A day after state Bank of India (SBI) took the decision of linking the interest rate of short-term loans and large savings deposits rates to the external benchmark of MPC’s repo rate to address the issue of rapid transmission of changes in rates (interest rates) decided by RBI‘s Monetary Policy Committee (MPC).
The SBI chairman Rajnish Kumar on Saturday said that loans and deposits of below ₹ 1 lakh will continue to be lined to the current MCLR (Marginal Cost fun-based Lending Rate) to protect the retail customers from market fluctuations.
“The category which we have linked to the external benchmark is the best category–all cash credits and overdrafts above ₹1 lakh. Here also, for accounts with ₹1 lakh and below, we’ve kept out of the purview as we believe that retail customers should not be forced to suffer from the market vagaries,” Kumar told reporters while attending an even organised by Chamber of Commerce sidelines.
Becoming the first domestic bank, SBI said it will be linking interest rates on savings bank (SB) deposits with balances over ₹1 lakh and cash credit (CC) accounts and overdrafts (OD) with limits above ₹1 lakh to the repo rate decided by the Central bank. The new regulations will be effective from May 1.
At present lenders like Kotak Mahindra Bank, Yes Bank, RBL Bank and Singaporean lender DBS Bank are paying higher interest of about 5-6% on the saving account deposits, regardless of the amount. While SBI and other big lenders like ICICI and HDFC Bank offer an interest rate of about 4% per annum.
Now after the announcement, from May 1 bank will earn an interest of 3.5% on the saving account deposit of over 1 lakh. While for amount less than 1 lakh interest earned would be 4%.

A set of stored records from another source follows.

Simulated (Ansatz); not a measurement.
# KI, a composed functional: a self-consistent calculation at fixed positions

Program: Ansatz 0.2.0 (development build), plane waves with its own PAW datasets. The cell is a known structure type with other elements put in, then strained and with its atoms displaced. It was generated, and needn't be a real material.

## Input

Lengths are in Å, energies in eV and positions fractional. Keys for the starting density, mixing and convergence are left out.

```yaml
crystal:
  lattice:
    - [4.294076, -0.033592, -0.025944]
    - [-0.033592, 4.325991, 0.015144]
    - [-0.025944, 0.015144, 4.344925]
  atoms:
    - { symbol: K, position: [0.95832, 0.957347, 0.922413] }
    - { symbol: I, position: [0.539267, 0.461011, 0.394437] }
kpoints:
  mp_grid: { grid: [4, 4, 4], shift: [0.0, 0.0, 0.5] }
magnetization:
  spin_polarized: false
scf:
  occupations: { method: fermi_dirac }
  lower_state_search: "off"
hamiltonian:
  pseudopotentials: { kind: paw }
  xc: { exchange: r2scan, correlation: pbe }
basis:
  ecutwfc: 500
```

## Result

On the issue SBI Chairman also commented that, across the world the retail loans are not left to the market forces alone, its the corporate loans accounts which are left to the market forces. Further, he also said that the SBI’s decision was in sync with the central bank earlier order on MCLR and loan prices.
“Retail loans will continue to be linked to MCLR for the time being. If the loan is long-term in nature, you cannot re-price it very frequently…that way MCLR is a good solution,” Kumar said.
Linking savings bank deposits rate to the repo rate to MCLR, will lead to self adjustment of of MCLR in accordance to the change in repo rate.